Towards the end of a phone interview with Latin America Reports, the former U.S. Ambassador to Panama John Feeley quoted a poem in Spanish written by the 19th century Nicaraguan poet, Ruben Diario. The poem, “To Roosevelt,” addresses U.S. President Theodore Roosevelt and challenges him to reconsider his approach to Latin America. Now, as a civilian, Feeley is doing the same to President Trump.
In an extensive profile in The New Yorker titled, “The Diplomat Who Quit the Trump Administration,” Jon Lee Anderson portrays Feeley as a man of deep convictions, a diplomat-gone-rogue. For nearly three decades, Feeley served as a foreign officer in Mexico, Colombia, and Panama, until December 2017, when he resigned.
“I could no longer toe the administrative line and explain things the President did, like building a wall, demeaning immigrants, and defending both sides of a neo-Nazi protest,” Ambassasdor Feeley told Latin America Reports.

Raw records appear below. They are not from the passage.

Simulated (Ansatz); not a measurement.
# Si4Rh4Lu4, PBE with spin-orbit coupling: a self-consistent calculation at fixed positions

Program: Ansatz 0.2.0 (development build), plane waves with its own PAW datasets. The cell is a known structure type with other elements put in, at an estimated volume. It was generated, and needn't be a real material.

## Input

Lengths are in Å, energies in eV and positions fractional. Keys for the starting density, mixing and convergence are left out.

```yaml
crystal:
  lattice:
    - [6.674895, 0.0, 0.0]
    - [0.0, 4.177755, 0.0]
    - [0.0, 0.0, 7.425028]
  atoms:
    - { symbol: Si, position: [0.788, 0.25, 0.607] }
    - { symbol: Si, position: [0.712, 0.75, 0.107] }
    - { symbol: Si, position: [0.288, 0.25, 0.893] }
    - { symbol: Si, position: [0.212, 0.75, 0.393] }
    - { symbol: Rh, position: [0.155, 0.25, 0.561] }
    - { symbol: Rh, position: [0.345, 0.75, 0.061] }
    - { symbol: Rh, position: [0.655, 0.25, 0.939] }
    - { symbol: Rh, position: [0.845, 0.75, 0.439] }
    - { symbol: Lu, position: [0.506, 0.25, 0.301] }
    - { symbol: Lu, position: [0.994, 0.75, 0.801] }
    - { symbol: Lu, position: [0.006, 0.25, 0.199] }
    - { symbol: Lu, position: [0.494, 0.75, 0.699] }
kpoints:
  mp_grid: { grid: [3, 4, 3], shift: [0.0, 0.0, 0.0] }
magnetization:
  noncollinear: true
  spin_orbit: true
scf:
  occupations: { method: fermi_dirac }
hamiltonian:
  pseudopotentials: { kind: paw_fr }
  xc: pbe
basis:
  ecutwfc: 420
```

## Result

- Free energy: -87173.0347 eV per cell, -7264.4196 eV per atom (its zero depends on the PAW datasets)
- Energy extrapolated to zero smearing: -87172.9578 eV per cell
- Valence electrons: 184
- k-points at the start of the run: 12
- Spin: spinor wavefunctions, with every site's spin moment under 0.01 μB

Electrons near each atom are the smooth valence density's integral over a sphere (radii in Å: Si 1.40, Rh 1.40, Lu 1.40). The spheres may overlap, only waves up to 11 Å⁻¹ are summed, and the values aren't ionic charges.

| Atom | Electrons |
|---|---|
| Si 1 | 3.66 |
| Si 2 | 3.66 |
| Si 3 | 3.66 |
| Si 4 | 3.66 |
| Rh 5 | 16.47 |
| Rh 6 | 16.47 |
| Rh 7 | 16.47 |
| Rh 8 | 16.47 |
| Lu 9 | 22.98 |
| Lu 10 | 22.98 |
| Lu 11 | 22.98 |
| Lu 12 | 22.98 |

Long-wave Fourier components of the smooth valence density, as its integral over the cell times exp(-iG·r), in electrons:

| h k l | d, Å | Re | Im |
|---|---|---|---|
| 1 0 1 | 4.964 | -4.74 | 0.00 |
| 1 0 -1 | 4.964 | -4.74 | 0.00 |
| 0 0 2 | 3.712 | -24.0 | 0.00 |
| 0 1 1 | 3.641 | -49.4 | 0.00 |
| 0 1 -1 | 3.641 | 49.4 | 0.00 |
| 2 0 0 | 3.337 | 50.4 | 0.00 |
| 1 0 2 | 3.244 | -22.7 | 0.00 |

According to The New Yorker piece, Feeley has never joined a political party and has voted for and served under both Republican and Democratic presidents. He’s not only well-versed in U.S. foreign policy in Latin America, he has helped shape it. Now he is committed to “bringing the Western hemisphere together” through a different platform — the media.
This transition was calculated but unwillfully instantaneous–his active resignation on March 9th, 2018 was synchronized with the publishing of an op-ed in The Washington Post after his private resignation in December was leaked to the president.
Over a year after this op-ed was published, Feeley called in for this interview from Cascais, Portugal where the Horasis Global Meeting was taking place. Bumping shoulders with current and former heads-of-state, Feeley seemed to enjoy the opportunity to speak and write freely, all the while carrying himself as a laid back statesman himself.
In the op-ed, Feeley briefly addresses the leak but uses most of his words to decry the president’s policies on immigration and reintroduce himself as a concerned citizen. He writes: “A part of my resignation letter that has not been quoted publicly reads: ‘I now return home, with no rank or title other than citizen, to continue my American journey.’ What this means for me is still evolving.”
Earlier in the month, Feeley co-authored an article for Univision, where he is now a political consultant. In the piece, he describes the U.S. president’s decision to halt aid to Honduras, Guatemala, and El Salvador as “stunning, even by President Trump’s chaotic standards.” What might look like letting loose for Feeley, is really a shift in platform.
“This [platform] comes with a responsibility,” he said. “You have to understand that there is a difference in being a blogger and someone who is on a published platform. The higher level of having to verify what I say is what separates me from the citizen journalists who are out there.”
What also separates him from citizen journalists is having a key awareness of the issues that are most pressing to the region and the kinds of approaches that have historically been in the United States and Latin Americas’ best interests.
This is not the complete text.